When you begin working on a book, what do you do first? Research? Brainstorm? Plot?

The couple comes first. The hero and heroine’s romantic, emotional, and sensual dynamic are the heartbeat of every story, and they’re the reason for everything else in the book. All else follows.

Usually one comes to me before the other, but pretty quickly the other follows. For instance, for Captured by a Rogue Lord, whose hero is a Robin Hood-like pirate, I was writing the first chapter when his first lieutenant, Jin Seton, started speaking. After about two lines of Jin’s speech I knew that Jin had to have his own story. It was that clear, that quickly. And Jin told me that his heroine had to be Viola. I know it sounds kind of crazy, but that’s really how it happens most of the time! Jin and Viola’s love story became How To Be a Proper Lady.

On other occasions, the couples come to me at the same moment, as when I was planning my ghost Regency Captive Bride (which itself was a wonderfully mystical experience that happened in Wales), or with Eleanor and Taliesin in I Loved a Rogue, when I knew the moment I wrote the prologue to the first book in that series everything about their love story from the first glance onward.

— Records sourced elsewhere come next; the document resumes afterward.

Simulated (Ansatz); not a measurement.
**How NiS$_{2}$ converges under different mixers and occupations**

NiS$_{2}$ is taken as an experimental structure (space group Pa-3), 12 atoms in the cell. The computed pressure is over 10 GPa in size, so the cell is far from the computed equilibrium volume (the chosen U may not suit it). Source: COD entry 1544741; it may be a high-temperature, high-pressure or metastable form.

The Duke offers a great example of my usual process: Amarantha said she wanted Gabriel as her hero. First I researched tons about Scotland and the Royal Navy and Jamaica and all sorts of other things (like whisky distilleries!). Then I started writing, I researched more, brainstormed with trusted friends, and finally finished a draft and shared it with friends who are romance lovers and scholars for feedback. After that I did some rewriting and editing, and–voila!–the novel was ready to publish.